Thursday, November 14, 2013

Who Is at the Front of the Room? “Higher” Education

Picture this scene at Wartburg Theological Seminary where I am blessed to teach.  Classes start early.  Alert, eager, engaged, we dig into studies together. Although I may sit at the front of the room, ten minutes into the hour, it’s not just my wisdom students copy down, but some new theological insight we discover together that none of us would have thought of on our own.  Next is chapel, followed by time in the refectory  to connect. One hears a buzz about global concerns, new student projects, meetings. By noon conversation has turned into action perhaps in the Dubuque community, perhaps in the broader church and world. 

Learning together, life together, all over the place.  Yes, students respect the faculty.  Likewise faculty respect students, their ideas, gifts and experiences.
Wartburg is a strong academic institution. And a strong learning community. The two go together. When any environment is merely hierarchical, assuming knowledge is inside only one person--the professor/teacher, pastor/priest-- teaching and learning are limited.
Appropriate teaching authority lies in setting the stage for people, the body of Christ Christians would say, to be learning around the Word of God together.

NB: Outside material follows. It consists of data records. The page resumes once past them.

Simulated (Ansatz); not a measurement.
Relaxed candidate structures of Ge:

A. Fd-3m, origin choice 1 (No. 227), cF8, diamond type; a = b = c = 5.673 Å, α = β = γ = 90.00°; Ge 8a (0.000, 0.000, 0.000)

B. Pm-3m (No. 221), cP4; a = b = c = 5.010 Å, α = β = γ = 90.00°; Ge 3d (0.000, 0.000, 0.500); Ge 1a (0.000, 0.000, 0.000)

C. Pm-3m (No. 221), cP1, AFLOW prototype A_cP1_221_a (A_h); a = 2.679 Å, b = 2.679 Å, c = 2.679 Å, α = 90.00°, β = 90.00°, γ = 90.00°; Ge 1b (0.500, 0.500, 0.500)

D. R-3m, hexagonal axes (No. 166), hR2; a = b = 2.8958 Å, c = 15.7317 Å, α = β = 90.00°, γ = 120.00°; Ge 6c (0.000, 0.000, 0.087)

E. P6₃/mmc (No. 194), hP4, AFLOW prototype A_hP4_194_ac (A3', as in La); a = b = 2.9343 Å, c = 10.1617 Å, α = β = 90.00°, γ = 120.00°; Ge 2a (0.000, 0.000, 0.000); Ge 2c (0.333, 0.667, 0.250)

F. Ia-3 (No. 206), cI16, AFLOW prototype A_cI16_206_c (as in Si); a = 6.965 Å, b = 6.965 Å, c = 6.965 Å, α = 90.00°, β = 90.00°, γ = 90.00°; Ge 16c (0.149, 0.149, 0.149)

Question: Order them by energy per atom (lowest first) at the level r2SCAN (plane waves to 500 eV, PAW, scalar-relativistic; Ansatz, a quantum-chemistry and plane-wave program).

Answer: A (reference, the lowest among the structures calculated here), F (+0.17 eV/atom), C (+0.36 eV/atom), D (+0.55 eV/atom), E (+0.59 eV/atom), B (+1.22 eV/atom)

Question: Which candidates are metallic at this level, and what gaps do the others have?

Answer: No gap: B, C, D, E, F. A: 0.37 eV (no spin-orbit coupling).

Only God is the Almighty One, so for me to “Lord it over” my students (Oh, did I say “my”?) is to confuse roles. That is not to say we professors abdicate our responsibility to teach, and to read, research, and publish. And there’s accountability, mutual accountability.  But students do not write a paper merely for the professor, rather, as adult learners, they study, read and write for their own growth and therefore learn in order to serve as ministerial leaders in the church and world.
Teaching and learning in community is extraordinarily challenging.  It’s much easier to deliver a lecture or preach a sermon while others remain quiet, “at our feet,” so to speak. But Jesus taught “on the way,” on the road, in the midst of people’s real lives, real needs. He interacted with them.

We are called to teach, believing the Holy Spirit resides in each person. That opens us to receive a student’s new insight, questions, comments, living examples. We learn from those whom others might discount.  We learn across gender, socio-economic, racial boundaries. 

No one student is at the head of the class. In fact, the shape of the class and learning itself changes. Amazing what we can learn together. This is higher education.